But most importantly, our fantasy content allowed our customers to create tens of millions of pieces of informative, valuable content where that content heretofore had been impossible to create.
Soon, Automated Insights expanded into dozens of verticals, including finance, marketing, healthcare, business intelligence — basically any industry that has a lot of data and the need to communicate that data efficiently and insightfully. It turns out that’s almost every industry. In fact, you’ve probably read quite a bit of our content without even realizing it.
How We Automate Content
This is the basic recipe for how automated content works, although to be totally transparent, we do indeed have patents and secrets around how we produce the highest-quality content at such great speed. It all starts with data.
In a sports context, this is the data produced from a game or match. For finance, it could be the price of a company stock.
Whenever new data hits the system, our NLG engine analyzes this new data and creates another narrative. To make these stories more robust, we almost always integrate historical performance data into the analysis. For additional context, we usually apply third-party data — this can be geolocal data, weather data, even social media data, as long as it relates to the original data in an informative manner.
We automate the data science for each set of data, and discover the most relevant and important facts related to the purpose of the article. That purpose, the lede or topic of the article, can be one of several dozen or even a hundred different scenarios, determined by what the data tells us. For instance, one game recap might be about a thrilling finish while another might be about an outstanding individual performance.
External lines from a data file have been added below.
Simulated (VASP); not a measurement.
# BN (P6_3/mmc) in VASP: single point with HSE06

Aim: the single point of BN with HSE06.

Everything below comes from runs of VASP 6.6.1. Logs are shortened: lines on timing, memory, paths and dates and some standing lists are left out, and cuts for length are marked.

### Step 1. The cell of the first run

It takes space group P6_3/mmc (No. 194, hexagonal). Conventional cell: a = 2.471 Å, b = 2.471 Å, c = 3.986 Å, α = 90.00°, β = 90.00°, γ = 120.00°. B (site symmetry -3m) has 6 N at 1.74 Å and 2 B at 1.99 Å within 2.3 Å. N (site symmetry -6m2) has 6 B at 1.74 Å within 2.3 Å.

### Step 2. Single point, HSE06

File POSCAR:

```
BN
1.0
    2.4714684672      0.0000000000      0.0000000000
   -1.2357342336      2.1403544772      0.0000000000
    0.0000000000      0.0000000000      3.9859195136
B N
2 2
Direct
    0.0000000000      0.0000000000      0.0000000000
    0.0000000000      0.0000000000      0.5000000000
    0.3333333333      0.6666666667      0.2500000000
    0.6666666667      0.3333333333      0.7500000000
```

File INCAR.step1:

We then prioritize those insights and present the most important facts first, in the same way a human would write about them. We use a custom lexicon and tone for each type of article we create. We also edit as we write, which allows us to make changes based on what we’ve already written or to refer back to a fact we’ve already stated.
Finally, we deliver the article via web, mobile, email, any format the customer chooses, and we can use our own API or a custom-built API to automate the delivery to the customer’s specifications, even integrating with publishing software the customer already uses.
Why Automate Content?
Automation is good at some things, not so great at others. Automation has trouble with quote context, sentiment, investigation, reasoning, and so on. Machines can do that, but the application of such logic must be very targeted for it to have much value.
So that begs the question: What’s the purpose of automated content?
To reiterate, it’s not replacing journalists. Automated content provides the most benefit in situations where humans can’t write or won’t write. As data accumulation grows at an increasingly rapid pace, automation can handle the analysis of larger and larger sets of data much more efficiently than humans.
Turning back to sports, the traditional way of describing a game or match with data was the boxscore, which provides a few dozen data points for analysis. Over the last 10 years, play-by-play data has become standard, upping the data volume to a couple hundred data points per game. This isn’t overload for a human analyst or journalist, but it can be quite time-consuming to review.
Today, live camera and sensor data being captured at the professional level in almost all sports, it’s common to capture hundreds-of-thousands and even over a million data points per game. This is way more data than a team of analysts and journalists can digest, especially in near-time or real time.
Automated content can do this analysis relatively quickly, even in real time, producing insights and then presenting those insights to the journalist in a consumable and usable format.
The Future: Reach, Depth, and Speed
So when we talk about the future of journalism as it relates to automated content, there are three key areas where automation will allow journalism to expand.
Let’s first talk about reach. Automation allows journalists to cover more events, regardless of the size of the population that the event impacts or the location of the event itself. This is often referred to as the “long tail,” a tail which has been reduced over the last few decades as newsroom budgets shrink.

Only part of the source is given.